New Law: Medi-Cal To Dramatically Scale Back Estate Recovery

There are big changes coming. Gov. Jerry Brown just signed the state’s Budget Bill, which included special provisions dramatically scaling back Medi-Cal’s right of recovery after the death of a Medi-Cal beneficiary. This change will help minimize the devastation faced by some families when later forced to sell the family home to settle up with Medi-Cal.

Health Care Services Historically Subject to Recovery

Historically, this right of recovery applied to the following: (1) All health care services received by a Medi-Cal beneficiary after age 55, and (2) a Long Term Care (nursing home) subsidy received by a Medi-Cal beneficiary of any age.

Current Rule: Recovery Applies to All Assets Owned By Beneficiary

Under current law, when an individual receives a Medi-Cal subsidy for the cost of long-term care, Medi-Cal has the right — after the passing of that individual and his/her surviving spouse – to recover the value of benefits paid, unless the individual is survived by a disabled child.  That right of recovery has historically applied to ALL assets in which the beneficiary had an interest, regardless of whether they are held in a Living Trust, Joint Tenancy or Pay on Death (“POD”) accounts.  Until now, the only way to protect against recovery was for the beneficiary to engage the services of an Elder Law attorney to proactively plan for recovery avoidance by, for example, making carefully structured lifetime gifts of the home and other assets to family members, creating specially designed Irrevocable Trusts, and the like.  Until now, the garden-variety “Living Trust” did nothing to protect against recovery, nor did holding assets in Joint Tenancy or POD accounts.

New Rule: Recovery Will Apply Only To Assets Subject to Probate

Under the new law, Medi-Cal’s right of recovery will only apply to assets which pass from the beneficiary to others by probate or by a probate summary procedure.  By way of example, assets held in the individual’s own name, alone, and designed to pass by Last Will, would typically be subject to probate and would still be exposed to recovery.  However, assets held in a Living Trust will soon be immune from recovery, as the trust is designed to pass ownership upon death without a probate.  Likewise, assets held in Joint Tenancy form or in Pay On Death (“POD”) form will also usually be immune from recovery, as they are likewise designed to pass ownership to the survivors without probate.

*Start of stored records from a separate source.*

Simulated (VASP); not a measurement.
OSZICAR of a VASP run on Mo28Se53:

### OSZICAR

The new law will only be effective for individuals dying after January 1, 2017.  Thereafter, it should be relatively easy to avoid Medi-Cal recovery by merely holding assets in a format which avoids probate, such as in a Living Trust or in Joint Tenancy or POD account formats.  Indeed, given the prevalence of Living Trusts, and the use of these beneficiary-type accounts, it may soon be the rare family that experiences Medi-Cal recovery after the death of a loved one. Caution:  the new law does not expressly address whether the new Transfer of Death Deed will also be immune from recovery.

The new law has some other helpful features:

(1) There will be no recovery, in any event, if the beneficiary is survived by a surviving spouse or domestic partner;

(2) There will be no recovery, in any event, against a home of modest value, defined as a home worth less than 50% of the average price of homes in the county in which the home is located;

(3) Upon request, Medi-Cal must furnish, at least once per year, an itemized statement for a $5 fee; and

(4) Interest charged on Voluntary Post Death Liens will be limited.

Proactive planning will still be necessary for those persons who are at risk of dying before the new law takes effect, but for others recovery can usually be avoided by merely holding assets in a form which avoids probate.